Fits one of two possible Bayesian Instrumental Regression for Disparity
Estimation (BIRDiE) models to BISG probabilities and covariates. The simplest
Multinomial-Dirichlet model (dir
) is appropriate when there are no covariates or when
all covariates are discrete and fully interacted with another. The more
general Multinomial mixed-effects model (mmm
) is a supports any number of
fixed effects and up to one random intercept.
Usage
birdie(
r_probs,
formula,
data = NULL,
model = c("auto", "dir", "mmm"),
prior = NULL,
prefix = "pr_",
se_boot = 0,
ctrl = birdie.ctrl()
)
Arguments
- r_probs
A data frame or matrix of BISG probabilities, with one row per individual. The output of
bisg()
can be used directly here.- formula
A two-sided formula object describing the model structure. The left-hand side is the outcome variable, which must be discrete. A single random intercept term, denoted with a vertical bar (
"(1 | <term>)"
), is supported on the right-hand side.- data
An optional data frame containing the variables named in
formula
.- model
A string specifying the type of model to fit: either
"dir"
for the Multinomial-Dirichlet model or"mmm"

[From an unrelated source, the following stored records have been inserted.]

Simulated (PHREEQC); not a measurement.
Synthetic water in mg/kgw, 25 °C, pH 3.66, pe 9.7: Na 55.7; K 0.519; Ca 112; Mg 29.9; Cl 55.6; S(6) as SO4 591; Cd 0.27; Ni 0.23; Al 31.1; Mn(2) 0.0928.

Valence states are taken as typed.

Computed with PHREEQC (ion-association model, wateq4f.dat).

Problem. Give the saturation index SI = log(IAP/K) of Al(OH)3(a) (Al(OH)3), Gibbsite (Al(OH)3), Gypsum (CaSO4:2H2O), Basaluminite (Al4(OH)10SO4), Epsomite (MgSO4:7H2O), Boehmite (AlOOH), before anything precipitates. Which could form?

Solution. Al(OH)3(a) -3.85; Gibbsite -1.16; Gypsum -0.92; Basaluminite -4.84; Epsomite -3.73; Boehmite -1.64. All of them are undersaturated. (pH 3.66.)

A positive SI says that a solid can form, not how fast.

for the Multinomial mixed-effects model. The default,"auto"
, will select the most computationally efficient model available:"dir"
ifformula
has no covariates or a fully-interacted structure, and"mmm"
otherwise. More details on the model specifications can be found in the "Details" section below.- prior
A list with entries specifying the model prior. When
model="dir"
the only entry isalpha
, which should be a matrix of Dirichlet hyperparameters. The matrix should have one row for every level of the outcome variable and one column for every racial group. The default prior is a matrix with all entries set to \(1+\epsilon\). Whenmodel="mmm"
, theprior
list should contain two scalar entries:scale_beta
, the standard deviation on the Normal prior for the fixed effects, andscale_sigma
, the prior mean of the standard deviation of the random intercepts.- prefix
If
r_probs
is a data frame, the columns containing racial probabilities will be selected as those with names starting withprefix
. The default will work with the output ofbisg()
.- se_boot
The number of bootstrap replicates to use to compute approximate standard errors for the main model estimates. Only available when
model="dir"
. When there are fewer than 1,000 individuals or 100 or fewer replicates, a Bayesian bootstrap is used instead (i.e., weights are drawn from a \(\text{Dirichlet}(1, 1, ..., 1)\) distribution, which produces more reliable estimates.- ctrl
A list containing control parameters for the EM algorithm and optimization routines. A list in the proper format can be made using
birdie.ctrl()
.
Value
An object of class birdie
, for which many
methods are available. The model estimates may be accessed with
coef.birdie()
, and updated BISG probabilities (conditioning on the
outcome) may be accessed with fitted.birdie()
.
Details
birdie()
uses an expectation-maximization (EM) routine to find the maximum
a posteriori (MAP) estimate for the specified model. Asymptotic
variance-covariance matrices for the MAP estimate are available for the
Multinomial-Dirichlet model via bootstrapping (se_boot
).
The Multinomial-Dirichlet model is specified as follows: $$
Y_i \mid R_i, X_i, \Theta \sim \text{Categorical}(\theta_{R_iX_i}) \\
\theta_{rx} \sim \text{Dirichlet}(\alpha_r),
$$ where \(Y\) is the outcome variable, \(R\) is race, \(X\) are
covariates (fixed effects), and \(\theta_{rx}\) and \(\alpha_r\) are
vectors with length matching the number of levels of the outcome variable.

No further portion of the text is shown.